Sometimes my genealogy work causes me to feel pulled in many different directions. I want to spend more time researching my father's Irish family, but also his mother's colonial American roots. I want to look into my mother's German and Belgian ancestors a little more, and travel to Ohio to dig through records I can only find there.
But for now, I'm immersed in my husband's two families and the books I'm writing about both of them. The book on his mother's side of the family is titled: Pilgrims, Pioneers and Cowboys. This is an amazing family with ancestors who arrived on the Mayflower and others who came from Switzerland before the Revolutionary War. Many of them ventured out in Conestoga Wagons or on horseback to reach unsettled areas in Kentucky, Ohio, Illinois, Iowa and beyond. And my husband's grandfather was a cattle rancher, an actual "cowboy," whose ancestors in Switzerland were also ranchers. Most of the text is finished for this book and I am putting the final touches on the genealogy reports before I send it off to the book designer and then the printer. But first I will publish another book.

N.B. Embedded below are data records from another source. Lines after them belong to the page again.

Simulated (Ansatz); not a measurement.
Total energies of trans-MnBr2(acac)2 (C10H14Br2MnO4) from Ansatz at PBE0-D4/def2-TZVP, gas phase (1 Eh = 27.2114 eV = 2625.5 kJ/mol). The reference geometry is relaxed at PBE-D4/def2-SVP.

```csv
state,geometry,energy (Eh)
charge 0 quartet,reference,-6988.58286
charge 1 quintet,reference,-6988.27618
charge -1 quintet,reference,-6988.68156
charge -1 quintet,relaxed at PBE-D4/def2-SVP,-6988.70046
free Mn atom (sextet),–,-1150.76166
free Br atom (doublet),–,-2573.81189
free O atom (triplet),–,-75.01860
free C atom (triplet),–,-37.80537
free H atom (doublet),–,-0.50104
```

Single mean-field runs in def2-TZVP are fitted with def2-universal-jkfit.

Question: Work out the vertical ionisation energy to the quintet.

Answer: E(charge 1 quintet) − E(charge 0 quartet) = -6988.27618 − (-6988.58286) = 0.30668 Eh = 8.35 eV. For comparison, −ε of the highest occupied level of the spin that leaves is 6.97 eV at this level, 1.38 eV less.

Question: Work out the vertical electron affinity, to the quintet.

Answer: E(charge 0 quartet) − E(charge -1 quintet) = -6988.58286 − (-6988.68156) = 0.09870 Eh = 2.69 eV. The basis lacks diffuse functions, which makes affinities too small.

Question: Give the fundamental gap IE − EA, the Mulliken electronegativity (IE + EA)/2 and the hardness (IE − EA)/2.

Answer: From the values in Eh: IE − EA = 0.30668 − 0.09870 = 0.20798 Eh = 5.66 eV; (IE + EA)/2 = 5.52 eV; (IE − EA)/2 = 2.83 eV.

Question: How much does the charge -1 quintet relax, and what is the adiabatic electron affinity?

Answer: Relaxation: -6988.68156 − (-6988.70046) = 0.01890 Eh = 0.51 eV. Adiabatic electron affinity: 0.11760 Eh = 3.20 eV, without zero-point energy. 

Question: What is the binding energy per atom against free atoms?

That book concerns my husband's paternal side and its title is: From Croatia to California. All of the ancestors in this book came from a small island in present-day Croatia (Brac), except for his great grandfather, who was born in Bohemia, the modern Czech Republic. One generation of these ancestors, his grandparents' generation, all came to California in the early part of the twentieth century. And so, over the past year, I have contacted many relatives and had conversations with them about their part of the family.
On my husband's grandfather's side (The Terich side) 3 out of 5 siblings came to America. His grandfather, Anton or Tony, his great uncle Nickolas or "Barba Mico" and his great aunt Maria, who seems to have disappeared. (Two siblings, Ivan and Daniella, stayed on the island of Brac and raised large families there.) My husband and I have met with the descendants of Nickolas and learned what we could about that branch of the family. Then we turned to his grandmother's side.
His grandmother, Madalena Jeseta (changed to Yeseta in America) was the youngest of 6 siblings, although she wasn't the last to arrive in America. She had three sisters - Maria, Anna, and Selma - and two brothers - Ante or Anthony and Mate or Matthew. My husband and I have met with descendants of Anna, Anthony and Selma, and next week we will be having one last meeting with descendants of Maria and hopefully Mate. I say hopefully because we are not sure who will be at the event.
We are attending a luncheon at St. Anthony's Croatian Church in Los Angeles next Thursday. This is the church where many family members were baptized and married. They have a monthly luncheon where, I'm told, many of the long time members of the parish come to socialize. Some of the family members with whom we've already met invited my husband and me to come to meet other family members at the luncheon and we're going. I have many questions I hope to have answered, so I'm quite excited about it. These are mostly second cousins of my husband that he's never met so he's eager to go and learn more about his extended family. And we're also anxious to see this 100 year old church so filled with history.
Once we have that meeting, I'll put the finishing touches on the book and send it off to the book designer. Hopefully, it will be ready for distribution sometime in May, and after finishing his mother's family history book I can get ready for my trip to Ireland, and the search for my Brennan ancestors.